I sent my nieces to pack necessities. I grabbed my "go" bag. Nine o'clock in the morning. I was ready.

But apparently, before we could leave, my mom had "some things" to do. Maybe my dad and I could take the kids to the aquarium? You know, a three hour tour?


Oh, little aquarium shark. Do you think you're
safe? Are any of us safe here?


We finally left late in the afternoon, headed for a hotel my mom had booked while we idled at the aquarium. Two hours from our beach house - which we hoped to return to - it certainly held promise. Indoor pool. Complimentary breakfast. Twenty-four hour snack shop. It even had a Target nearby.

A Target with a Starbucks.

Just as we crossed the bridge to the mainland, my phone rang with an alert. Mandatory evacuation of all Outer Banks. We had beat the exodus by mere minutes.

Day 7 of our uphill climb. Leaving my nieces with my dad at the hotel, my mom and I trucked off to Target for supplies. I was also going to get two - no, four - days' worth of Starbucks.

But the Starbucks was dark. Empty as a deserted isle. Panicked, I flagged down a Target employee. Why wasn't the Starbucks open? Where was the staff?

With her charming Southern laissez-faire, she shrugged that the Starbucks staff had just not come in that day.

I demanded answers. Did you call them? Did anyone call them?! Please call them!

Sometimes, she shrugged, that just happens with Starbucks.

An untold number of days in a hotel with five kids and no Starbucks? I was clearly devolving from The Skipper to Piggy - subjected to the decisions and self-preservation of others. No Starbucks?! What am I, Superman? HOW WILL I SURVIVE?!

Dejected, I moved onto my shopping list. My mom was securing a few days' worth of meals that could be prepared in a hotel room. I was securing supplies for when the boys burned down the island.

Non-perishable food. Bottled water. Flashlights. Batteries. Duct tape. Fortunately, I already had my Cabela's Multipurpose Tool. Everything from a knife to scissors to needlenose pliers in one handy $5 package.

My mom balked at my purchases. The hotel likely had a generator. Why bother with flashlights? The snack shop has water. Sodas, even. And what was the purpose of the duct tape?

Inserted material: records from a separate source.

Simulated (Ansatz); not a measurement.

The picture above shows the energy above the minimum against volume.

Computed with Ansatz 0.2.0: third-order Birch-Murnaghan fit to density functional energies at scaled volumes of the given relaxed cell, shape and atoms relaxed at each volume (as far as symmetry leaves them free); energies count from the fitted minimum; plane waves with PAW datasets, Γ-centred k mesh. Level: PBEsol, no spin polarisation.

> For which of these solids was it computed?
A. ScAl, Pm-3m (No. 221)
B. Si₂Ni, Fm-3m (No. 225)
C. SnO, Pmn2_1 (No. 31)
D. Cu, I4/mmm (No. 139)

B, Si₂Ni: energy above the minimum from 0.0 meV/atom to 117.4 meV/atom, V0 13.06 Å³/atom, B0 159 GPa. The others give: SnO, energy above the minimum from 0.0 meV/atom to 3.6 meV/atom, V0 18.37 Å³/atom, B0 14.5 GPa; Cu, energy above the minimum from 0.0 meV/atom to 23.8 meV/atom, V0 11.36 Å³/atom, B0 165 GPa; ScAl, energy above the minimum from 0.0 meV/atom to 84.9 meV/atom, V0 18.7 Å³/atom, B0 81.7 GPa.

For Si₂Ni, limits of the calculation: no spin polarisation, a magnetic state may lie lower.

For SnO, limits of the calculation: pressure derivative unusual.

"The duct tape," I said flatly, "is in case we need to tape cardboard over the windows. Or stop people from eating our food rations."

"Would you duct tape me?" she asked.

I'd duct tape her first.

We returned to the hotel. I stashed my supplies. I settled the children in bed. I went to the 24 hour snack shop, where I picked up a Snickers bar and discovered that - mercifully - the snack shop had Blue Moon. Lots and lots of Blue Moon.

The storm hit our hotel in the wee hours. I listened as it buffeted and pummeled our inland hotel. I watched as the lights went out. For an hour, the hotel remained dark.

No generator.

Sadly, Irene portended the end of our tropic island nest. We were unable to return to our house in Pine Knoll Shores. We went home, never more happy to be back from a vacation. The drive home was almost as bad as the drive down. Due to power outages, I was relegated to using the shade of a tractor trailer to pee.

A lot of people were relegated to peeing under that tractor trailer.

But one problem remained. We had left many belongings at the house. It would take weeks for the rental agency to return everything to us. My parents speculated that maybe they would return to Pine Knoll Shores to expedite the process.

So here is where I remind you that I am a control freak. Sometimes - sometimes - I try to control other people. I was not thrilled at the idea of my parents going back, and I told them so. We could all wait for the rental agency to send our belongings. End of discussion.

Except the next day my phone rang. It was my mom. But when I answered the phone, I immediately realized that she had butt dialed me. My mom was asking my dad how they were going to explain "it" to me.

I later learned that "it" was their plan to fly to North Carolina and retrieve our belongings. My mom's accidental call had occurred while she and my dad waited for their flight.

Tell her the truth, my dad urged.

My mom disagreed. If they told me the truth, I'd be angry. She didn't want me to be angry.

So lie, my dad said.

But my mom was opposed to lying to me as well. Because I'm so smart - her words, I'm just repeating them - I would figure out my parents had lied. So what should they tell me?

The truth, my dad repeated.

But if we tell the truth, my mom replied, I would be angry with them. She didn't want me to get angry. What should they tell me?

Lie, my dad said.

My parents continued, completely unaware that I was listening to every single word.

I hung up after three cycles. For all I know, they're still having this conversation.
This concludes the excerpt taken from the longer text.